3D Reconstruction on Desktop Tutorial

From BoofCV
Revision as of 20:19, 18 October 2021 by Peter (talk | contribs) (→‎Building)
Jump to navigationJump to search

This tutorial is targeted at people who want to use BoofCV's 3D reconstruction pipeline, but are not developers and are not afraid to type commands in to the command line. 3D Reconstruction / Photogrammetry in BoofCV will be a work in progress for a while. The fact that it works as well as it does is surprising.

Setting Expectations

The initial development was focused on processing video sequences where it selects key frames to use. This is where it works best right now. However, most people like to take still photos and then create a 3D model from that. It's a bit hit or miss with sets of images. What I've noticed is that people don't have as much overlap between views and that makes things more difficult.

Good

  • Video sequences with a mixture of close up and far away objects
  • Highly textured scenes
  • Translational motion sideways from the object
  • No calibration or hints required!
  • Can split a video up into different objects automatically

Bad

  • Drone footage is hit or miss
  • Glare, smooth textureless objects, reflections, ... etc
  • Does not use all the information available (EXIF, IMU, ... )
  • Can't link all the images into a single scene

Informal Comparison to Meshroom/AliceVision

By visual inspection it was clear that Meshroom does a better and more stable job in almost all scenarios for sparse reconstruction. The one exception was the 3-view case where BoofCV could often converge to a solution when Meshroom could not. While hard to compare, it does look like BoofCV's dense reconstruction might be better. Meshing needs to be added to BoofCV before a direct comparison can be done.

BoofCV and AliceVision take two fairly different approaches to reconstruction, it should be interesting to see if the 3-view + self-calibration approach used in BoofCV can become as stable. AliceVision takes a more traditional approach where it guesses (using a nominal value) the focal length then expands the scene using 2-view pairs.


Requirements

These instructions are written for Ubuntu. You will need to have Java installed but everything else should take care of itself.

Building

You will need to latest and greatest code from Github and build the applications jar.

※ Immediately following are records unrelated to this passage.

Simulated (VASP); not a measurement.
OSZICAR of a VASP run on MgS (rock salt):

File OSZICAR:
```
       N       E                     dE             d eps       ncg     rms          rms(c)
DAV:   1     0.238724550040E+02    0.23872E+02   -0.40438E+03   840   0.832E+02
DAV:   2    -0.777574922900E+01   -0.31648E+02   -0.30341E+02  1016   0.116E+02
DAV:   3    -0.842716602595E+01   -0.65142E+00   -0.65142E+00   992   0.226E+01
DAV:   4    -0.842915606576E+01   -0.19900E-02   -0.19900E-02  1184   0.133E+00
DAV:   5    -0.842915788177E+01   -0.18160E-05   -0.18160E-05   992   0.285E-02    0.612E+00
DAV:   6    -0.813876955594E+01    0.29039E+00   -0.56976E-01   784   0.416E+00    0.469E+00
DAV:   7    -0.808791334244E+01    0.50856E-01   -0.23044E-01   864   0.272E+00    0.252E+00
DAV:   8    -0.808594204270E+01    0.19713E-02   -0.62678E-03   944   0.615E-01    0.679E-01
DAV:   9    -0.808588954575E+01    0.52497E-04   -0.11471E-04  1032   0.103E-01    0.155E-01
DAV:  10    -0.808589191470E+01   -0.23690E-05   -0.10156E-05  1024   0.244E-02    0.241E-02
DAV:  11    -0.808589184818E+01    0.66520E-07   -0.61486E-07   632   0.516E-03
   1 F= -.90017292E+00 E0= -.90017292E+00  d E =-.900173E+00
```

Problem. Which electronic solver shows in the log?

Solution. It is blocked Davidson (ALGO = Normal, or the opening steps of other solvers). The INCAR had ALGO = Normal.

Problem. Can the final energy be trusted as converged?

  1. Checkout the source code as described here
  2. Build the code as described here.
  3. Run this command:
    ./gradlew applicationsJar

Example Data

An attempt was made to not cherry pick examples too much. It should work on all of these if you follow the instrucitons below but it will not work perfectly. Most likely it will have issues linking all the images together and will use only a subset. If it does manage to link all the images the results might look worse since the code currently makes no attempt to filter out noisy points on the edges of objects. You get the idea.

Processing a Video

First you will need a video to process. Grab one of the examples above. Next you will need to 1) convert the video to a sequence of images, 2) downsample the images, 3) select key frames, 4) then perform the reconstruction. Here's how you can do all of that:

mkdir images
ffmpeg -i your_video.mp4 images/frame%04d.png
java -jar /path/to/boofcv/applications/applications.jar DownSelectVideoFramesFor3DApp -i images -o small -w 800 --MaxLength --MaxMotion 0.20 --MinMotion 0.05
java -jar /path/to/boofcv/applications/applications.jar SceneReconstructionApp -i small/ --Ordered -o reconstruction --ShowCloud --Verbose

If the reconstruction doesn't work very well you can try adding the '--TryHarder' flag, see below. If that doesn't work then see what happens when you process it as an unordered set of images.

The reconstruction (and debugging information) goes into the output directory 'reconstruction'. Most people are probably interested in the final cloud.ply document. There's a good chance that if you view it in a 3rd party application there will be scaling issues because BoofCV currently does not filter out points that are close to infinity...

Processing Images

If you already have the set of images and you don't need to prune any of them then you can just invoke the command below:

java -jar /path/to/boofcv/applications/applications.jar SceneReconstructionApp -i path/to/images/ --TryHarder -o reconstruction --ShowCloud --Verbose

There are two key differences from the video example. There is no '--Ordered' flag which tells it the images are not in any particular order and '--TryHarder' flag. TryHarder isn't a requirement but it will increase the change of success significantly, but will run much slower. What this does is that it will consider more image features, reduce tolerances, and spend more time pruning outliers.

Viewing the Cloud

The built in viewer gets a bit slow when you have millions of points but for the most part gets the job done. It uses WASD keys and the mouse to move around. Try using the mouse plus shift, cntrl, and alt keys and see what happens.

java -jar /path/to/boofcv/applications/applications.jar --GUI 

Then click on the viewer button.

Alternatively you can try 'osgviewer' but you might run into issues with it being too smart and auto scalling the scene. You will also want to turn off lighting (press 'l') so that colors are visible.

osgviewer /path/to/reconstruction/saved_cloud.ply